The Department of Planning has issued a circular and guidelines providing an overview of the new reporting requirements for political donations and gifts under the planning and Local Government legislation.
The amendments require the disclosure of relevant political donations or gifts when planning instrument proposals or development applications are made.
The amendments apply to council officers, elected councillors, applicants for development and development related matters which include EPIs, DCPs, concept plans and applications for declaration as State Significant Development, as well as Part 3A projects and modifications. There are also obligations for disclosure on persons who make written submissions supporting or opposing development applications or planning proposals.
These provisions do not relate to complying development certificates or applications or requests made by public authorities on their own behalf, or on behalf of applications that are excluded by the Regulations.
A disclosure must be made by any person who has a financial interest in a planning application and who has made a reportable political donation in the 2 years before the application is made or determined. The guidelines contain an example of a disclosure statement.
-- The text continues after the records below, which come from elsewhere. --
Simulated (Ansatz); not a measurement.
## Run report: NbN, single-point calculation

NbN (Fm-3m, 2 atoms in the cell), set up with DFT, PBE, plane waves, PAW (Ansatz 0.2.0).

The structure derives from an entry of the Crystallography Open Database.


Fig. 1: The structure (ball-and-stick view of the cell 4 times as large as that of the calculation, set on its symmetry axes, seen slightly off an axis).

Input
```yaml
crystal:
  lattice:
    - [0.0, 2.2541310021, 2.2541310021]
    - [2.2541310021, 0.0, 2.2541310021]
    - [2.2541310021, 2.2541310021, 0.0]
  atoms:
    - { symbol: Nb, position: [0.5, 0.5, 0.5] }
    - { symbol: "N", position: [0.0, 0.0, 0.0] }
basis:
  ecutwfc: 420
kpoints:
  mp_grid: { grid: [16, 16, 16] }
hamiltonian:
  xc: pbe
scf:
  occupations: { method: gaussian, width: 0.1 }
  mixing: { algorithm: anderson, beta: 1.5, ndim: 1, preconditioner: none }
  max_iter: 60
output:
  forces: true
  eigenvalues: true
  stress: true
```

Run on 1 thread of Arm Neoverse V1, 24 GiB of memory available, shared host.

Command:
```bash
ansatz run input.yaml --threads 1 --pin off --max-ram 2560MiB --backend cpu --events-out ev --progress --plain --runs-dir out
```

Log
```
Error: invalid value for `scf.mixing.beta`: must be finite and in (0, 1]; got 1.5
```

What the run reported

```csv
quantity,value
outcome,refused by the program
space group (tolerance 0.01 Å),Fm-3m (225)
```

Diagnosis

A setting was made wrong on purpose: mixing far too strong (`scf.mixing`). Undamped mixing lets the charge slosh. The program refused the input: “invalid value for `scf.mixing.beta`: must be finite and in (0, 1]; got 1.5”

In addition, council’s general manager is required to keep a public register containing each planning decision made by council, and the names of the councillors who supported or opposed the decision.
The guidelines also state that a general manager must refer any matter to the Director General of the Department of Local Government where they reasonably suspect that a councillor has not complied with provisions of the council’s Code of Conduct relating to the disclosure of political donations. These provisions are currently the subject of discussion between the Department and the Associations.
Most importantly, a person will be guilty of an offence by way of Section 125 of the Environmental Planning and Assessment Act 1979 if the person fails to make a disclosure of a reportable political donation or gift if it is reasonable for that person to have known that such a disclosure should have been made. The maximum penalty will be $22,000 or 12 months imprisonment, or both.
The circular, guidelines and legislation are available on the Department of Planning website.